“I think he’s right under [Jacob] deGrom honestly,” Harris said. “I think he has the same kind of effect toward hitters that deGrom has.”
Harris was just one of the many Braves praising Strider after he helped them claim a 5-2 win over the Phillies on Sunday afternoon at Truist Park. The young hurler notched his sixth double-digit strikeout performance and became the franchise’s first rookie in the Modern Era (since 1900) to record a 200-strikeout season.
“The fastball he has is electric,” Braves outfielder Robbie Grossman said. “Obviously, I’ve never faced him, but I asked [Phillies first baseman Rhys Hoskins] today and he said, ‘Yeah, it’s a really good 98-100 [mph].”
Strider reached 200 strikeouts at exactly 130 innings, quicker than any other pitcher in AL/NL history. Randy Johnson had previously set the record when he needed 130 2/3 innings to notch 200 strikeouts in 2001. Gerrit Cole had ranked second, needing 133 1/3 innings to reach the mark in 2019.
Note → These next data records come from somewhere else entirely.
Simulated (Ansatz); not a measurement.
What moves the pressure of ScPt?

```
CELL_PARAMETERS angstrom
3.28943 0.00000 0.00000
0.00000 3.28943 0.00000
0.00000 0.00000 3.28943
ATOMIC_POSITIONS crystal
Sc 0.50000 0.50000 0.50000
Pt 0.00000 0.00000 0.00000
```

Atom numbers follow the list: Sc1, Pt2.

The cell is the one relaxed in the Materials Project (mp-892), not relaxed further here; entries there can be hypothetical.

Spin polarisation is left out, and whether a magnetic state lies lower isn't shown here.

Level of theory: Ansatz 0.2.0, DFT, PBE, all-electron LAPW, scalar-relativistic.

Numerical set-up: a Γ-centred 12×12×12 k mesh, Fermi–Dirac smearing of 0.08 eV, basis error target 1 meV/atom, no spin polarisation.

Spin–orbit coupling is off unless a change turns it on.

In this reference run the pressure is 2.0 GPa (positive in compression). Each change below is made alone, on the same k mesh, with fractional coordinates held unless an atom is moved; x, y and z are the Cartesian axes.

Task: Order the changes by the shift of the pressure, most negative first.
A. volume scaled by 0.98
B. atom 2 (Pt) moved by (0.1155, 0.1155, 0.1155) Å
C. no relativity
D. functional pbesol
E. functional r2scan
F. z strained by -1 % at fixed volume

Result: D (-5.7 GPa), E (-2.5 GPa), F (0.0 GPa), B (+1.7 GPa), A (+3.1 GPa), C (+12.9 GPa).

“I've been so impressed with the guy and the work ethic and the consistency and the person and how he goes about his thing, and how he’s handled himself on the mound and how he can slow the game down,” Braves manager Brian Snitker said. “It’s just the whole package. It’s very, very impressive.”
With Strider carrying a no-hit bid into the sixth inning and Grossman tallying a couple of key extra-base hits, the Braves completed a three-game sweep of the Phillies and remained one game behind the first-place Mets in the National League East.
Strider allowed just one run and one hit while notching 10 strikeouts over six innings. The only hit was an Alec Bohm sixth-inning homer that Harris nearly prevented when he scaled the center-field wall and managed to get his glove on the ball.
“They could have just put the greatest catch of the year in the vault had he caught that one,” Snitker said.
“I’m really mad I got a glove on it and didn’t come down with it,” Harris said.
Quite honestly, it didn’t look like Harris had a chance before the ball actually deflected off his glove. But that didn’t stop Strider from providing this comical response.
“I told [Harris] I would have caught that one easily,” Strider said. “When I’m patrolling the wall during [batting practice], I’ve made some pretty spectacular catches. Mike and these young kids have a long way to go.”
The Braves gave the 21-year-old Harris his MLB debut on May 28 and moved Strider from the bullpen to the rotation on May 30, when they were 23-25 and 8 1/2 games back in the NL East race. They were 2-10 in games started by their fifth or sixth starters before that change was made.
Nearly four months later, the Braves have gone 13-7 in games started by Strider, who has posted a 2.77 ERA in those 20 outings. Not bad for a guy who started 2021 at the Single-A level and entered this year with just 21 professional starts. He also totaled just 10 starts at Clemson before the Braves drafted him in the fourth round of the 2020 MLB Draft.
Still, here is Strider having done something John Smoltz, Tom Glavine and Warren Spahn didn’t do at the start of their respective Hall of Fame careers. The only previous Braves rookies to record 200 strikeouts in a season were Bill Stemmyer (239 in 1886) and Kid Nichols (222 in 1890). Each of those pitchers tossed more than 350 innings.
“I have high expectations for myself, but like I said, I don't think you can pinpoint specific checkpoints to try and achieve,” Strider said. “Striking out 200 guys in a season wasn’t a goal of mine. It was just to keep us in games and to win games.”
Strider entered this season looking like a potential setup man or a future closer. He will exit it with a chance to win this year’s NL Rookie of the Year Award and the capability to compete for multiple Cy Young Awards throughout his promising career.
“It’s an awesome story,” Snitker said.